Few years back, dividend income is exempt in hands of taxpayers because company is paying DDT at the time of distribution of dividend however, after 2020 it is made taxable in the hand of taxpayers and company need not to pay any DDT on this announced dividend. Below are some of FAQ’s that are asked related to taxability of Dividend.

What is the meaning of Dividend?

Dividend usually refers to the distribution of profits by a company to its shareholders. However, in view of Section 2(22) of the Income-tax Act, the dividend shall also include the following:

(a) Distribution of accumulated profits to shareholders entailing release of the company’s assets;

(b) Distribution of debentures or deposit certificates to shareholders out of the accumulated profits of the company and issue of bonus shares to preference shareholders out of accumulated profits;

(c) Distribution made to shareholders of the company on its liquidation out of accumulated profits;

(d) Distribution to shareholders out of accumulated profits on the reduction of capital by the company; and

(e) Loan or advance made by a closely held company to its shareholder out of accumulated profits.

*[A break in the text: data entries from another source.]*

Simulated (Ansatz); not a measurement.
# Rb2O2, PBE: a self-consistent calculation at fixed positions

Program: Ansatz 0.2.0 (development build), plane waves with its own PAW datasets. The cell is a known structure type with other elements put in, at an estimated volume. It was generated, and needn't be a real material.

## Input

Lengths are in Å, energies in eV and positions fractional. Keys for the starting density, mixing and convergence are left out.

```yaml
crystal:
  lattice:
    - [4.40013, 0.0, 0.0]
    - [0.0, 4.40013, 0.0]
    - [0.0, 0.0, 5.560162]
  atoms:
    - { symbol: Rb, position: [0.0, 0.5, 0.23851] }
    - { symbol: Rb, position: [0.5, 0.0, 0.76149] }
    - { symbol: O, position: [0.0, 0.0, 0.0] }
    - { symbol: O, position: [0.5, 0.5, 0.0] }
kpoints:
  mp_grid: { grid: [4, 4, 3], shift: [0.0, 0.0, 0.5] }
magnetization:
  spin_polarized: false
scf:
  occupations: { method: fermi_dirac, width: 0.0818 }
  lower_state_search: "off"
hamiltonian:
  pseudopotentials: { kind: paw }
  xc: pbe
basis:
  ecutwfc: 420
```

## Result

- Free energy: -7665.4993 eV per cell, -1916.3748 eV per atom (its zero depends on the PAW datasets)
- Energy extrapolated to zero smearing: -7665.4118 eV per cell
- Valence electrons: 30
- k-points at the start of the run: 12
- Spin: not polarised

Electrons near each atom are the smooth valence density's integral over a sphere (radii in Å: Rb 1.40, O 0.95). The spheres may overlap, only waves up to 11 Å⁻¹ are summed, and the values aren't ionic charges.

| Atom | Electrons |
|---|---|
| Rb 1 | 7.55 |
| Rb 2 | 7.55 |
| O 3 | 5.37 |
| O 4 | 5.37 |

What changes were introduced in the tax treatment of dividends from domestic companies after April 1, 2020?

Before April 1, 2020, dividends were tax-exempt for shareholders, and companies paid Dividend Distribution Tax (DDT). Post-April 1, 2020, DDT was abolished, and dividends became taxable in the hands of shareholders.

I am short term swing traders and received dividend of Rs.50000/- during the year, under which income head my dividend is taxable?

As a short-term swing trader who received a dividend of Rs. 50,000 during the year, the dividend income would be taxable under the head “Income from Other Sources.” Dividend income is generally categorized under this head in the income tax return. It is important to report this income accurately when filing your tax return and the applicable tax rates for the income from other sources will be applied to determine the tax liability on the received dividend.

What is the tax rate applicable on my dividend income received?

The tax rate applicable on dividend income received as an investor would be as per the normal tax rates applicable to person and income is taxable U/h “Income from Other Sources.”

Whether any expenditure is allowed against dividend income received?

Yes, certain expenditures are allowed against dividend income received, but they are limited.

Deduction for Interest Expenditure:

  • The assessee (shareholder) can claim a deduction for interest expenditure that has been incurred to earn dividend income.
  • However, the deduction is limited to 20% of the total dividend income.

No Deduction for Other Expenses:

  • No deduction is allowed for any other expenses, including commission or remuneration paid to a banker or any other person for the purpose of realizing such dividend.

In summary, while there is a provision for a deduction related to interest expenditure, it is subject to the 20% limit of the total dividend income. Other general expenses incurred in earning dividend income are not eligible for deduction.

What are the tax obligations for domestic companies regarding dividends?

Domestic companies are not liable for Dividend Distribution Tax (DDT). Instead, they must deduct tax at a rate of 10% under Section 194 if the aggregate dividend to a resident shareholder exceeds Rs. 5,000.

During the previous year, I have received a dividend of Rs.2050/- but during ITR Filing, I have not disclosed this Income. Whether, there will be any problem in future?

As discussed earlier, dividend is taxable in the head of recipient and taxable at the slab rate. As of now, all dividends are reflecting in AIS Report. Non disclosure of this dividend income tantamount to under reporting of income, which may invite notice from department.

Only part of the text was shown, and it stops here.